TFTP is a bit tricky because of how the protocol works. The client sends Ack's to the same port from which the data came from the server. This is problematic with a port based LVS setup because the client ends up sending packets to the VIP on a port that it is not expecting packets. The answer to this is to use firewall marks.

TFTP Protocol:

  1. Client:12345 -> LVS: 69 (Request File)
  2. LVS:23456 -> Client: 12345 (Data)
  3. Client:12345 -> LVS: 23456 (Ack)

And this is where the problem is, with a port based config, the LVS router doesn't know to listen on some random high port so the packet is dropped. The Real Server is listening on that port, but the client doesn't know anything about the real server. This is where firewall marks come in to play, set up iptables rules on the lvs servers that mark all of your TFTP packets.

Architecture

This configuration is on a Direct Routing layout. but it should not matter much.

Configuration Example

Adding Firewall Marks

In order to identify and group TFTP packets together use firewall marks. iptables can add the marks to your TFTP packets. Since TFTP uses any unprivileged port it's kind of like the carpet bombing of port selection, you will need to include them all. This will limit you to making TFTP the only UDP service that uses unprivileged ports for that particular Virtual Service IP.

iptables -t mangle -A PREROUTING -i eth0 -p udp -s 0.0.0.0/0 -d <VIRTUAL IP> --dport 69 -j MARK --set-mark 1
iptables -t mangle -A PREROUTING -i eth0 -p udp -s 0.0.0.0/0 -d <VIRTUAL IP> --dport 1024:65535 -j MARK --set-mark 1

Put those in an init script, or rc.local that runs on both of the LVS Directors.

lvs.cf Configuration

I probably should not assume that everyone is using piranha, but that is the config I have so that is what I'll document.

The lvs.cf the config changes are simple, instead of the port option you use the fwmark option. In my example I left the port option for fun, but I think it's ignored.

virtual tftp {
    active = 1
    address = <VIRTUAL IP> eth0:1
    vip_nmask = 255.255.255.0
    fwmark = 1
    port = 69
    persistent = 45
    expect = "OK - answer from server"
    use_regex = 0
    send_program = "/usr/local/bin/check_tftp --connect %h"
    load_monitor = none
    scheduler = wlc
    protocol = udp
    timeout = 6
    reentry = 15
    quiesce_server = 1
    server ftp1 {
        address = 10.0.0.2
        active = 1
        weight = 1
    }
    server ftp2 {
        address = 10.0.0.3
        active = 1
        weight = 1
    }
}

Monitoring

You may notice I call a check_tftp script, I took the Nagios Plugin.

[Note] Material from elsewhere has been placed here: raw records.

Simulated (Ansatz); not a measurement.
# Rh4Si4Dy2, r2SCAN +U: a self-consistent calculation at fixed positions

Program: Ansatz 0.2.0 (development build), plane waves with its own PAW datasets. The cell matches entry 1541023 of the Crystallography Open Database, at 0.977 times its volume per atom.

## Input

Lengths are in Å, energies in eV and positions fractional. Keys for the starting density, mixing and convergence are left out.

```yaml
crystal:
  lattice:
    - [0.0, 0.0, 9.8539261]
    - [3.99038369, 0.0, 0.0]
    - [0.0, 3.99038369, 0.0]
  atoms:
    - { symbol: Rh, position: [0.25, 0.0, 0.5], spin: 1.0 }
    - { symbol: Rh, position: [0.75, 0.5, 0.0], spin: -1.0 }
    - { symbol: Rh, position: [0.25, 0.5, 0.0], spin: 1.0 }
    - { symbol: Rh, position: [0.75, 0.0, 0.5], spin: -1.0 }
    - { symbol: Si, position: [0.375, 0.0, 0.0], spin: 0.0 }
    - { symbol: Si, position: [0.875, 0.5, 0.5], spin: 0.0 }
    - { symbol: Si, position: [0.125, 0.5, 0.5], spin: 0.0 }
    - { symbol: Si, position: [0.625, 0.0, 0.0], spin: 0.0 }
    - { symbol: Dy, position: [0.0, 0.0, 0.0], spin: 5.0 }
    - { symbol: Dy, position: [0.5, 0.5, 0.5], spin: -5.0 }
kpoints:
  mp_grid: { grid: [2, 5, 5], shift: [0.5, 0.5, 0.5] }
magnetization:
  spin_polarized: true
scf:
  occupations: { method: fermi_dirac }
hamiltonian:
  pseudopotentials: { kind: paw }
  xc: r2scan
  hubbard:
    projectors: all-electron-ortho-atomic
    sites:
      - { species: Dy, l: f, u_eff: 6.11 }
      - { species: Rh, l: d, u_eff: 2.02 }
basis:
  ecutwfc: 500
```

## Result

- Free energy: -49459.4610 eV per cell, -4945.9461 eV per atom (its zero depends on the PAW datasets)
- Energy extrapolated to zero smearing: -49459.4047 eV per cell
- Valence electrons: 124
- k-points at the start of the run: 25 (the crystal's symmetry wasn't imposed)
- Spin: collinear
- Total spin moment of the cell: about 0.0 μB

A Hangup with Red Hat Piranha -- Fixed in 0.8.6.2

Another thing that is Red Hat Piranha Specific, but somebody here might run into it. This check_tftp script used with nanny, does not detect that a tftp server is not available, when the tftp client tries to time out it fails because the nanny process is blocking SIGALRM the signal that it uses on timeout. I had to compile nanny without it blocking SIGALRM as I could not find a way in a shell script to unblock that signal. Also nanny does not like when check_tftp returns with error codes. so I had to modify the script to always exit 0 instead of the different statuses it returns for Nagios.

Conclusion

I conclude that I wish I had this wiki when I started figuring this one out. I pieced this together with info from LVS-HOWTO services multi-port document.